How to pick a service and a problem

We started with a list of services. This included both internal services owned by us and external services which could cause problems for our services if they went down. For our first few fire drills, we simply picked a random service and then had the owner come up with a hypothetical scenario. This worked well, but coming up with a hypothetical scenario on the spot could be difficult. So eventually, we created a Google sheet full of scenarios, and I built a Slack bot that reads the sheet and posts a random service and scenario right to our team dev channel.

When coming up with a scenario, the level of detail is up to you. You can keep it as simple as “The service needs to be restarted/rolled back”, “Check the logs” or “Check if the service is up”. Or you could run more complicated scenario, based on things that have actually happened to the service. I’d recommend the simpler case for any service that isn’t super mission critical. If a short outage of your service won’t bring everything to a halt, then keep it to surface level details. Your teammates only need enough knowledge of your service to begin debugging; everything else they can figure out if they need to.

Why we do them

Fire drills come with a few major benefits for our team. Done regularly, fire drills ensure that anyone on the team could handle the basic day to day administration of a service if all of its owners are on vacation. We’re not a large team, with only 5 devs and we’re split over several major areas. As a result, we sometimes can get pretty siloed, as everyone focuses on their own projects. Fire drills help to break that siloed behavior and to force us to learn more about each other’s services. Things like where a service lives, where it’s logs are, how to read those logs, who it’s primary users are and how to deploy it are things everyone on a team should know. Fortunately, the average fire drill involves several of these issues, so everyone gets a chance to learn.

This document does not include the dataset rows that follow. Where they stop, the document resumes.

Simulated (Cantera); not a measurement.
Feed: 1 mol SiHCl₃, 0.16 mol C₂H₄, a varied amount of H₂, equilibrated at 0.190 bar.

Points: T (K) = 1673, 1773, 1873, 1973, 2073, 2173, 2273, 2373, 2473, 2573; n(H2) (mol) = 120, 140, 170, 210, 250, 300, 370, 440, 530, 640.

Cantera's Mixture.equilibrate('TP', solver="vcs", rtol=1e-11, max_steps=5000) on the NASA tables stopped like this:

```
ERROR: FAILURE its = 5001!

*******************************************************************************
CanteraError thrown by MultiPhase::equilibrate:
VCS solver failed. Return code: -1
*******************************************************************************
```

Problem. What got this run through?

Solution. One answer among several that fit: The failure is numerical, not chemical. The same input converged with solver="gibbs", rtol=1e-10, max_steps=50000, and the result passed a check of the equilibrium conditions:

Fire drills also force us to re-examine our documentation. It’s always a little embarrassing as a project owner to have to admit that everything the team just did was wrong because your documentation is several months out of date, so they naturally encourage you to make sure your docs are current. They help to point out confusing phrasing too. If it’s slowing the team down in a fire drill, it’s a good idea to reword it. And they make sure that all of the docs are easy to find and in one place. If they aren’t, the team is going to get frustrated very quickly.